How To Move Followers To Engaged Collaborators
It’s the people who are already with you that take your work to the next level.
A social media presence in the hope of more followers doesn’t guarantee a meaningful connection. In fact, it’s easy to engage yourself to broke when you are led by how many people you hope you can attract. Striving for a larger online following does not equate to success.
In the pursuit of followers and likes, we often overlook the power of a core group of engaged collaborators.
In reality, most online connections are weak relational links. They are touchpoints that serve us as having some form of influence.
Let’s focus on making that shift from passive followers to nurturing engaged collaborators.
The Idea
A strong place to be is to have a group of people who not only appreciate your work but actively support and contribute to it.
These are the people who believe in you, resonate with your values and recognise that everyone can succeed. Let’s call this treasured group as your, ‘supporter network.’ This becomes the heartbeat of taking everything to a new level. It’s about confidence, commitment and recognition that no one was meant to try and figure it all out on their own.
Even better when you have a team of people around you, each person supports one another and helps to share what you do far and wide. Not because they have to, but because they want to.
When I began You Are The Media, everything was directed from me. When you start something new, it can be a lonely place. I now realise that the longer you are at the wheel, the trust grows. It takes time, you just have to be prepared to stay the distance and be led too far off course.
This isn’t about wanting to build a fan club, that’s self-focused, but a collective of people who want to join in.
We’re going to look at how people feel compelled to join in and in turn, elevate your entire efforts.
What You Can Do
Engaged collaboration is so much more than regular people commenting on your work, it’s about joining in.
Through my experience, this is how it works where we can all have a place at the table.
1) You Deliver An Idea That Continually Connects With People
Engagement isn’t about responding to people’s comments and messages. It’s about delivering work that genuinely connects with people. You make that shift to a more emotional place.
It’s about finding a common theme that someone else can easily understand. What is a value that is dear to you that people can stand beside? Your worldview, and your values – form the bedrock of your unique domain. It’s all about simplicity and finding that spark that propels you forward. Read more here on building a space people want to join in with.
What happens is that your idea starts to branch out in different directions.
Expertise – Going deeper into a topic, helps build your confidence in sharing ideas and observations from what you do and the world around you.
Permission – Can you show glimpses into your world where getting involved is better than passively standing on the sidelines? For instance, we have challenges at our YATM Lunch Club events. One of the reasons for this is to share the benefits of taking part, maybe break a World Record?
Entertain – Over time you start to see that your business world and everyday world should not be kept separate. It has to start with you, but over time people want to join and when you ask, it becomes easier to say yes. I now look at offline events as scaling camaraderie and online (particularly YATM Club) are all about scaling the ability to work together.
Building better branding occurs when you build this emotional bridge.

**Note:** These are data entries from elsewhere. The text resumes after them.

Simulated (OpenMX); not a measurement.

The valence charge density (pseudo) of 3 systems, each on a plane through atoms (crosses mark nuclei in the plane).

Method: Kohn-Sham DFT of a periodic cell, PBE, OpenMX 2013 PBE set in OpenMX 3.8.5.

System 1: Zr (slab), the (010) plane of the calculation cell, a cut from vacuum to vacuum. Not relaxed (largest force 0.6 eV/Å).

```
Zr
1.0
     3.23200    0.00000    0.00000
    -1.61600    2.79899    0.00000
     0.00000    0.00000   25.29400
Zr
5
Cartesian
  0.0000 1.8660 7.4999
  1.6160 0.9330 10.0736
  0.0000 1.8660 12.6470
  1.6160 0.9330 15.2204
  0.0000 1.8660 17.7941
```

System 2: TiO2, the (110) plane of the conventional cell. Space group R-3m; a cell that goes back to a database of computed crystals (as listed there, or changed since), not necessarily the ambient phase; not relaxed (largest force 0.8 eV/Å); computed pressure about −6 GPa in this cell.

2) You Promote Inclusion Over Exclusivity
Instead of creating barriers between you and your audience, find ways to invite people in.
Your audience seeks connection, not relentless information.
This is completely different from trying to lure people in with lead magnets where people leave their email so you can build your list. They work for sign-ups, but it doesn’t mean that someone else is ever going to commit.
Everything works better when people feel included. Not a one-way information push, but subscribers are actively involved. Here is what I mean by inclusion with your subscribers.
If you have a newsletter, this is what I mean by inclusion.
🔆 You respond when someone replies to your email. It could be something they learned or just an acknowledgment that they appreciate the work.
🔆 You feature subscribers doing good work and a nod back to them. If you are building your own space with people in it, it doesn’t always have to be about you.
🔆 You include your audience in the whole creation effort. There can be times when you need a helping hand. It could be asking your audience a question in your newsletter that takes 10 seconds to fill in.
Here is an example of what I do where people feel a part of the whole activity, rather than practice distance.
Every Thursday someone from the community always starts my newsletter. It’s called the YATM Takeover. They are the faces everyone sees at the start. It’s called the You Are The Media Takeover. They introduce themselves, share a slice of their life, and recommend something to watch, read, or listen to. No self-promotion allowed.
The reason I do this is to not only build a sense of community but trying to find ways to transform a newsletter into a two-way street.
3) You Understand That Great Work Happens Together (It’s Not All On You)
Empowering those around you to speak up, get involved and action is at the core of engaged collaboration. What happens, over time, is that your audience becomes a community and meaningful initiatives take shape.
Let me share with you an example of a new experiment we are working on at YATM.
We enjoy working with Bournemouth & Poole College and they have a Creative & Digital Career Day during October. What started as an invitation for me to present to students is becoming something much more substantial where the YATM community delivers something far more valuable as a collective effort, rather than one person at the front of a room.
During the day, the YATM community will represent two panels to share advice with students. It could be sharing wisdom to their younger selves, the biggest career mistakes they have made, and the learning experiences that have stayed with them today. This all represents contribution from being a part of a team, rather than one voice sharing a perspective. That is what engaged collaboration represents where it is the strength of being a part of a wider group.
When everything is built around a person, you have an audience. When everything is built around an idea, you have a community.
Let’s Round-Up
Real influence lies in building a team around you, where you all feel bigger than if you were trying to make a dent on your own.
Large numbers are great for ego and social proof, but when you find the people who resonate with your message, actively participate and just feel a part of everything that is happening, it helps your cause flourish.
In the end, real success is measured by the strength of the meaningful connections you forge. As you shift your mindset toward engaged collaboration, commit to inclusion, and connect with those who truly matter, you’ll discover that the future belongs to those who build genuine connections and make great work happen together.